The circumstances surrounding Jackson's death last week have become a federal issue, with the DEA asked to help police take a look at the pop star's doctors and possible drug use. Allegations have emerged that the 50-year-old entertainer had been consuming painkillers, sedatives and antidepressants.

Asked if he would be shocked or surprised if Michael's drug use was proven, Jermaine Jackson said, "I would be hurt." He said he had heard about prescription drug use in the 1980s when his brother was hurt in an accident filming a commercial but did not know if drug use was a possibility more recently.

"I don't know about these things, because I hate anything with drugs," he said, adding that it hurts the family for people to say things about drug use "because we don't know."

Psychic entertainer Uri Geller, a former Jackson confidant, said he tried to keep Jackson from abusing painkillers and other prescription drugs, but others in the singer's circle kept him supplied.

"When Michael asked for something, he got it. This was the great tragedy," Geller said in a telephone interview with The Associated Press from his suburban London home.

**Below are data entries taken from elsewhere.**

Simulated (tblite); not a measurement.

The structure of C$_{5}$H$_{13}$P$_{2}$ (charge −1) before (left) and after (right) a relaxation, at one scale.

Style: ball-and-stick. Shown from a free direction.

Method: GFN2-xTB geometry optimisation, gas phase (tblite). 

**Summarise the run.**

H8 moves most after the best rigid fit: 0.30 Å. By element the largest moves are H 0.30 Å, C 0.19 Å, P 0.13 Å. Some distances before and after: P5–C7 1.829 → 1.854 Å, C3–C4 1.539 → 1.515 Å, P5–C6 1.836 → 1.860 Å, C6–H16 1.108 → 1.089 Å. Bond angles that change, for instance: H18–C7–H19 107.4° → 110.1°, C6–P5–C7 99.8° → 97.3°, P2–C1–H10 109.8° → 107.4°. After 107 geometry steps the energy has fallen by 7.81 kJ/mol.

Jermaine Jackson said in the "Today" interview that he wishes he had died instead of his younger brother, and that Michael was "a gift from Allah."

The Los Angeles Police Department asked the DEA to help in the probe, a law enforcement official in Washington told the AP on condition of anonymity because of the investigation's sensitivity.

While the investigation into the singer's death deepened, passionate Michael Jackson fans spent another day in an uneasy limbo, awaiting word from the King of Pop's camp about where and when a memorial service might be held for their hero - and if they're even invited.

Speculation about the potential location of a memorial has ricocheted from the Staples Center to the Los Angeles Coliseum to the Nokia Theater. Jackson family spokesman Ken Sunshine said a public memorial was in the works but that it wouldn't be at Neverland.

The elimination of the proposed Neverland memorial came as a blow to many Jackson fans who had already descended on the estate in the rolling hills near Santa Barbara with the hope of attending a public viewing.

"We're terribly disappointed," said Ida Barron, 44, who arrived with her husband Paul Barron, 56, intending to spend several days in a tent.

On the legal front, Jackson's 7-year-old will was filed Wednesday in a Los Angeles court, giving his entire estate to a family trust and naming his 79-year-old mother Katherine and his three children as beneficiaries. The will also estimates the value of his estate at more than $500 million.

Katherine Jackson was appointed the children's guardian, with entertainer Diana Ross, a longtime friend of Michael Jackson, named successor guardian if something happens to his mother. A court will ultimately decide who the children's legal guardian will be.

Jermaine Jackson told Larry King he wasn't surprised that he or his siblings or father weren't mentioned in the will.

"It doesn't bother me because my mother is mentioned....We are a family. We don't let that get in the way."

He also said he would not want anyone to contest the will.

"If Michael makes a will no one should contest. It's what his wishes were," Jermaine Jackson said.

Jermaine Jackson told Larry King that it was interesting that Diana Ross was chosen as a guardian in case something happened to his mother.

"I think she's great," Jackson said.

Jackson's lawyer John Branca and family friend John McClain, a music executive, were named in the will as co-executors of his estate. In a statement, they said the most important element of the will was Jackson's steadfast desire that his mother become the legal guardian for his children.

The will doesn't name father Joe Jackson to any position of authority in administering the estate. Also shut out is ex-wife Debbie Rowe, the mother of his two oldest children.

Rowe, the mother of Jackson's two oldest children, plans to fight for custody of the children, according to a report from KNBC in Los Angeles.

Jermaine Jackson told King that leaving Rowe completely out of the will was "what Michael wanted."

The will, dated July 7, 2002, gives the entire estate to the Michael Jackson Family Trust. Details of the trust will not be made public.

Jackson owns a 50 percent stake in the massive Sony-ATV Music Publishing Catalog, which includes music by the Beatles, Bob Dylan, Neil Diamond, Lady Gaga and the Jonas Brothers.

Jackson, who died June 25, left behind three children: son Michael Joseph Jr., known as Prince Michael, 12; daughter Paris Michael Katherine, 11; and son Prince Michael II, 7.